The sanctions, aimed at pressuring the Syrian people, have hindered the reconstruction progress of Syria, Danura said.
PEACEMAKING OR TROUBLEMAKING?
Biden’s Mideast trip has been clouded by debates across media and among pundits over its purpose, timing and sincerity.
An article published by CNN on Sunday said that Biden might not be traveling to the region at all if it were not for the global oil market that has been battered by the Russia-Ukraine military conflict.
“As far as oil is concerned, this trip is an investment in the future, specifically the hope that an improvement in U.S.-Saudi ties will facilitate the Saudis increasing production later this year and into the next,” said the article.
Prior to his trip, Biden, amid criticism of the U.S. indelible human rights record in the Middle East, defended his decision to visit Saudi Arabia in a Washington Post opinion piece, insisting that he had long supported reforms and sought to “reorient but not rupture” relations with a longstanding strategic partner.
Biden’s planned visit to Israel and the West Bank “also risks playing into the hands of critics, who have accused the United States of not pushing hard enough to end the decades-old Israeli occupation of Palestinian territories,” The Washington Post argued in another piece.
According to a report of The New York Times published on Sunday, Biden will meet with Palestinian officials and may announce new economic support in the West Bank, noting that analysts and diplomats said that they did not expect major developments in Israeli-Palestinian relations.
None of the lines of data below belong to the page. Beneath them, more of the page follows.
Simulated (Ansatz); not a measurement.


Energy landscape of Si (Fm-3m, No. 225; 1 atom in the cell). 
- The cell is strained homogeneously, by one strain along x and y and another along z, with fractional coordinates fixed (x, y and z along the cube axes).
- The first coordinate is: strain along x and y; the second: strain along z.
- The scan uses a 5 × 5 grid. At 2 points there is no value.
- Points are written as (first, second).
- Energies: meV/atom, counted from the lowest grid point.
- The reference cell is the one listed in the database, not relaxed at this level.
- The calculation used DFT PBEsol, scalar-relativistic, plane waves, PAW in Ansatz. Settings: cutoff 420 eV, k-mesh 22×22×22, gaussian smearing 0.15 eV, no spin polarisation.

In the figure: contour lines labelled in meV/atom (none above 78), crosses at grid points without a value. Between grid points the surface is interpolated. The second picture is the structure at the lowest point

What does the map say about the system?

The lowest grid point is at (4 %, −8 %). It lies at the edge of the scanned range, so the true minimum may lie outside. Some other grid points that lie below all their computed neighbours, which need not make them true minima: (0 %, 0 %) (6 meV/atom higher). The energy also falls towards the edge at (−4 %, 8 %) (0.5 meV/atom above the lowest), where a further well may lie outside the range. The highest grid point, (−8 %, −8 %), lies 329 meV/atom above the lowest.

“U.S. engagement, let alone presidential involvement, in the Israeli-Palestinian conflict is no longer a priority,” The New York Times quoted Alon Pinkas, an Israeli former consul general in New York, as saying.
“The U.S. has reverted or shifted to alliance management, which is why an Israeli-Gulf, counter-Iranian coalition is far more important to the U.S. than solving the conflict,” he said.